We always stress the importance of ensuring KCS articles are written in the customer context and are problem-centric rather than solution-centric. We might capture and publish an article on “How to Change a Battery,” but if the customer is searching for “my car won’t start,” the likelihood they will find the appropriate article and resolve their problem is low. Similarly, if we position our KCS program in a solution-centric way (in which we talk about the how: creating and improving knowledge as a by-product of the case, linking knowledge articles to cases, etc.), our services executives may not understand the why: the value of the KCS program and how it helps solve their problems and achieve their business goals. Failure to position our KCS program in our executive’s context can severely impact the support we receive for our KCS implementation.
An analogy shared by a participant at a recent KCS World Tour may also resonate. If you are providing someone directions to get somewhere, you have to start with the person’s current location for those directions to be effective. If we want our executive team to arrive at an understanding of the value of KCS, we start with where they are today. To do that, we first need to understand their challenges and goals for the organization.

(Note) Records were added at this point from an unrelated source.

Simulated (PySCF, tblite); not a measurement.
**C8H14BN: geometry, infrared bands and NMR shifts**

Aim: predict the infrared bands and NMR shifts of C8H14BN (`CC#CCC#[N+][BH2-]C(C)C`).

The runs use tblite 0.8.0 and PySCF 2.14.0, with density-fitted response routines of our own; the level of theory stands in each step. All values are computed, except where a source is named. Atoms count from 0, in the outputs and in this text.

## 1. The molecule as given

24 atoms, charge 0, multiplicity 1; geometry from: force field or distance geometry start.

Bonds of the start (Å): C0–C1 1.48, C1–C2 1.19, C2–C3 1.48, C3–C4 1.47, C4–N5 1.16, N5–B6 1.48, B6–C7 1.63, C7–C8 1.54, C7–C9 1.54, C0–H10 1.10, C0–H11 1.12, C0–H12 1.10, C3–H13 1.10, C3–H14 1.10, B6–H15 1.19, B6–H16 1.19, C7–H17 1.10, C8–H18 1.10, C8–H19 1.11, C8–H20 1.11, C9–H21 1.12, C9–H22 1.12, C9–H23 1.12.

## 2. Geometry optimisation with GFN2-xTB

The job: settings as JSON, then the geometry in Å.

Of course, service organizations’ challenges and goals vary, but some we hear about often include:
- Improving customer/requestor satisfaction with the company’s service experience
- Lowering the cost of providing support/services
- Improving the ramp-up speed of new knowledge workers
- Minimizing the loss of IP during knowledge worker turnover
The key to gaining and sustaining executive buy in for a KCS implementation is providing line of sight from their objectives to the KCS program. Often we need to break down these objectives into supporting goals to provide that. For example, if an executive objective is to improve customer/requestor satisfaction with the service experience, a KCS implementation supports that by:
- Reducing time to resolution
- Reducing customer/requestor effort in pursuing a resolution
- Reducing case escalations
- Improving first-time fix percentages
Now it becomes much easier to tie KCS benefits to our high-level organization goals. It also allows us to identify measurable outcomes that should be goals for our KCS program. This goal alignment is critical! This will help us avoid the pitfall of placing goals on outcomes that the executive team does not care about, or even worse, placing goals on KCS activities. It bears repeating: do NOT put goals on KCS activities! We want to align our KCS activities to outcomes, and track the trends of KCS activities, but putting goals on activities will ultimately drive behaviors that will corrupt the whole KCS implementation.
Creating and communicating a strategic framework, a one-page document that ties together business objective, approach, and KCS contribution, is a worthy exercise that ensures we are aligned on goals that matter to our executives, and gives them just enough information about the investment we need from them to get there.
Once our executive team understands the context (that a successful KCS implementation will directly influence their top-level goals), we have a much easier time advocating for the content of a KCS program (the resources required to make it successful).